News
What Callaway learned from Boeing—and the other way round
It seems fair to say golf club innovation has reached a stage where the concept of making things “better” requires more effort than ever before. And perhaps nowhere is that complexity more apparent than in the area of aerodynamics.
Manufacturers have been studying and innovating on how to make drivers move through the air more efficiently for the better part of a decade. The forgiveness you can get from a large driver can be compromised by how its bulk negatively affects the way the club moves through the air. Trying to understand how to balance these factors has led manufacturers to seek partnerships with various independent and non-golf outlets. Adams Golf worked with Texas A&M a half-dozen years ago on its Speedline drivers. TaylorMade has gleaned knowledge from the San Diego Low Speed Wind Tunnel to improve its AeroBurner and M1 drivers. And, of course, Ping has championed the aerodynamics technology behind its successful G30 and recently introduced G driver, understanding fueled by a partnership with the Arizona State University.
Now, Callaway is breaking new ground in identifying the effect of aerodynamic drag on driver performance by partnering with a company whose primary function is getting big things moving through the air extremely efficiently. Boeing, the largest airline manufacturer in the world, helped Callaway’s new XR16 drivers combine a large clubhead with aerodynamic efficiency. It was not a simple exercise.
“For me, it’s a complicated question, quite honestly, because it’s a complicated problem,” said Jeffrey Crouch, senior technical fellow for flight sciences at Boeing. Remember, Crouch’s day job is to keep airborne something that weighs nearly 500 tons.
The partnership with Callaway (or for that matter, any company outside the airline industry) on the design of a product is rare for Boeing, but was an interesting endeavor because it wasn’t a one-way proposition for Boeing. Used to multi-year time periods for researching a problem, the team at Boeing only had a few months to help the Callaway team.

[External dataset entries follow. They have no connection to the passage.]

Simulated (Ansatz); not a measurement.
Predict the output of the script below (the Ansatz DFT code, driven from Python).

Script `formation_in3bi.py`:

Crouch pointed to the way Callaway uses "prototyping and how it allows them to make pretty rapid decisions” as a valuable educational tool for his team, which included engineers Harrison Chau and Adam Clark. “It was really interesting drawing parallels between the problems of a golf club and the problems of an airplane,” Clark said. “There are a lot of similarities and a lot of differences. The physics are always the same.”
Evan Gibbs, Callaway’s senior manager of R&D for woods, said Boeing’s team learned quickly how hard his job is. “They were actually kind of blown away by the constraints that our problem had,” Gibbs said. “It’s a very different process for them, but I think it’s one of the things they liked, the idea of getting their guys to think faster, maybe not having every possible bit of data before we make a decision, put them out of their comfort zone a little bit.”
The key result of the cooperation was a feature on the front part of the crown designed to create selective turbulence in an effort to reduce aerodynamic drag. “It was easier to make it worse than to make it better,” Gibbs said. Studying the problem with Boeing’s input via computational fluid dynamics led to the shape of and location of what’s called a trip-step.
“This is aggressively forward in order to try to trip the flow before it separates,” Crouch said.
This area of the crown is where much of the research is focused these days from others, too. For example, Ping has moved its turbulators even more forward to help with this idea, and even the subtle shape of the curve where the crown and face meet is an important region.
The challenge is to marry the aerodynamic benefits without sacrificing the decreased spin and better energy transfer from a lowered center of gravity. Occassionally, aerodynamics and performance butt heads. What Callaway and Boeing learned together is how to compromise. Like with Boeing’s efforts to improve fuel efficiency and emissions on its airplanes through better aerodynamics, the future for driver design, Gibbs said, isn’t necessarily just about making big things move through the air faster.
“Rather than making this faster,” he said, “it might be how do we maintain the aerodynamic efficiency and have a bigger face or with this other type of geometry that has other benefits.”
It also might be the case that golf finds itself appealing to other industries for new ideas. What’s certainly true is that golf’s technological challenges have plenty of appeal to other engineers. Boeing’s Crouch and Clark say they both have taken up the game as a result of the work done with Callaway on the XR16. It also provided perhaps a more direct level of job satisfaction.
“Sure, most people end up on an airplane and they benefit from it but they don’t really have an appreciation for it,” Crouch said. “But when you do something with a consumer product like this, which ends up in the hands of a lot of people, they know that they’re benefiting from it because they’re receiving an incremental performance gain. That’s a pretty cool thing.
“It’s a little bit different from our day job.”